This is strongly connected with the evolving SuperTask design. I would really like it if we could defer this discussion until later in the week. I will not be able to do real-time posting until then. David C and I need to give our full attention to Zeljko and Mario while we’re here.

Caches and buffers need to be though about carefully. Are we assigning all cacheing responsibilities to our own code and ignoring operating system file system caches? we’ve gotten quite a it of help in certain execution environments from system people.

Here is another use case to consider: generating index files for astrometry reference catalogs. @KSK’s new design involves reading one or more reference catalogs and creating a set of “sharded” files containing objects found within a particular range of HTM IDs. However, the input catalogs can be huge.
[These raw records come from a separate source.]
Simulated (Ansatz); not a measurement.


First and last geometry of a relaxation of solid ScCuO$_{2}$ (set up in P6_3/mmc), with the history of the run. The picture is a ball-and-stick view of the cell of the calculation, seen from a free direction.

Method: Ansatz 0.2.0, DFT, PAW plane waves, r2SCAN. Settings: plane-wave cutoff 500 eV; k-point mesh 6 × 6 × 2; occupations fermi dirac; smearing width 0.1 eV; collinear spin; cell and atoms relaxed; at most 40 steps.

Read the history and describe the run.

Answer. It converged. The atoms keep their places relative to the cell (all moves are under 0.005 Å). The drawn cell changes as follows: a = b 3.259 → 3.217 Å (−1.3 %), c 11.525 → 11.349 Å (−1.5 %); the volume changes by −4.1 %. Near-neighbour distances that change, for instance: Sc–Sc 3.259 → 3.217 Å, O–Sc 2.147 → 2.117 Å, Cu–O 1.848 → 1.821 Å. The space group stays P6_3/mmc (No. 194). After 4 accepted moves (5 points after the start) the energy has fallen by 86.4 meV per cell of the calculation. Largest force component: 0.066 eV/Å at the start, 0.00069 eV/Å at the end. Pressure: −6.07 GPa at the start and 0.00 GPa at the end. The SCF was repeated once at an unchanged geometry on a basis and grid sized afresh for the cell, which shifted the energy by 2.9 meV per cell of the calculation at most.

If the butler simply provides file handles that the task can read from and write to then it is easy to see how to avoid running out of memory: the task can process one object or subset/chunk of objects at a time and avoid accumulating much in memory. However, if the butler is going to do more than provide file handles then I wonder how memory will be managed.

I’m not sure that the Butler needs to be used to access the input catalogs in this particular case. This seems like a “prep” utility that need not be executed repetitively during production.

I was wondering if you might find time to address these questions now.

Also, a new question has recently come up: what happens if a task gets data from the butler and modifies it without putting it afterwards (this is a very common thing for a task to do, since making a copy can be expensive), and then suppose a later task gets the same data from the butler? Does the later task get the modified data (because it has been cached) or the persisted data? I hope the later task receives the original, persisted data, because the later task might not even know that the data was updated in memory, which could lead to subtle bugs.

Please let us know what API you would prefer for either the first task to inform the Butler that it is changing a returned object or the second task to inform the Butler that it needs a pristine copy and not a shared one.

If every task that modifies data has to explicitly tell the butler it has done so, then I think that will be a disaster, due to forgetting to supply the notification. So I think hope that is not under consideration. (If the butler could automatically tell that an object had been modified, that would be nice, but I doubt there is a safe way to make that happen).

So…I think if we want to support getting both kinds of data: cached, possibly-modified data or pristine as-persisted, then the task will have to tell the butler what it wants. That suggests some kind of flag. I would think the only safe default is “pristine”; if you are willing to use cached data that some task may have modified then you should probably have to say so.

If updating in-place is intended as a mechanism for inter-task communication, I’m worried.

I was actually thinking exactly the opposite.

Every task will always need a pristine copy of its input datasets; getting anything else would be a provenance nightmare. Moreover, a task can’t know if previous tasks have modified a cached version in-place, so we’d simply end up always loading everything from disk instead of using the cache. It’s the task that modifies a dataset that knows it has done so, so it has to be the one responsible for indicating this.

Rather than a callback to indicate that it has modified the dataset, however, I think what we want is a variant of Butler.get that tells the butler it will modify the dataset and hence it should not be cached. I haven’t thought through all of the implications of this, so I’m not at all certain, but I haven’t yet seen any critical flaws in this approach. The problem I see with this is that it means we’ll still reload things from disk, instead of copying them in memory.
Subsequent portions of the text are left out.